Real Estate

North Carolina investor pleads guilty in real estate auction bid rigging scheme

North Carolina real estate investor Darren K. Phillips is facing a maximum sentence of 30 years in prison and a $1 million fine after pleading guilty to his role in committing mail fraud related to bid rigging at real estate auctions.

Phillips is the second person to be charged in an ongoing federal antitrust investigation of fraud and bidding irregularities in certain real estate foreclosure auctions since 2010.

Phillips united with a group of real estate speculators to participate in a scheme to defraud institutions, homeowners and other select properties, according to authorities. They would then acquire money and property from financials through false and fraudulent pretenses or representations. 

The goal of the conspiracy was the fraudulently acquire titles to foreclosure properties offered through public auctions at suppressed prices in order to make and receive payoffs from co-conspirators and to avert the money away from financial institutions, homeowners and other foreclosure properties. 

As a result, mortgage holders received a lower price for the foreclosure property.

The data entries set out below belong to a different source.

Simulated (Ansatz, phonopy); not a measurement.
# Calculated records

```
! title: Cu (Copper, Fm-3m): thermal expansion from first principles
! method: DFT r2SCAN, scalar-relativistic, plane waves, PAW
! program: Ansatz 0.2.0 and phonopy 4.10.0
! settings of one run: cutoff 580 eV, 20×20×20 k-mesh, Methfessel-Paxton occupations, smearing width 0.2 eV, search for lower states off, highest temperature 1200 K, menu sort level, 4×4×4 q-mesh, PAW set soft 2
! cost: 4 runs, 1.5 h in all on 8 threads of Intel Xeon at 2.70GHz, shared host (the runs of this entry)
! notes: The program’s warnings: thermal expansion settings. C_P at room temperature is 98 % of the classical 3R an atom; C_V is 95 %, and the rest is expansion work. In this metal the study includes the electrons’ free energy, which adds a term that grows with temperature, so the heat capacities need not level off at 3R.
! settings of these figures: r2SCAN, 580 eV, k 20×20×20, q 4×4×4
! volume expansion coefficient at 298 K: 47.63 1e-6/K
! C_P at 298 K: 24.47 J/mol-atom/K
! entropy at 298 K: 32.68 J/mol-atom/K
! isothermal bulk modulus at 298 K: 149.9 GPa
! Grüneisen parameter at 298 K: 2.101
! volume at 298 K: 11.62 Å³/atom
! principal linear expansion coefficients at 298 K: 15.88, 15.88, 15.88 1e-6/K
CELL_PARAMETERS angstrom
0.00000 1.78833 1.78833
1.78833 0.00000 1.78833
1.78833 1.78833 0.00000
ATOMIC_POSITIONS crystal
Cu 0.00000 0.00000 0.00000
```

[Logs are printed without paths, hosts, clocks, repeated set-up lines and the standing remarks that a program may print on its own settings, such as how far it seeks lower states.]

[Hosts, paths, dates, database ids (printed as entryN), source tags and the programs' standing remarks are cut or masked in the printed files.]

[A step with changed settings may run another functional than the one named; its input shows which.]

“By artificially suppressing auction prices through payoffs and other illegal actions, the conspirators profited at the expense of homeowners and financial institutions,” said Scott D. Hammond, deputy assistant attorney general in charge of the antitrust division’s criminal enforcement program at the Department of Justice.  

“The division will continue to work with our law enforcement partners to investigate anti-competitive practices in real estate foreclosure auctions in North Carolina and elsewhere,” he said.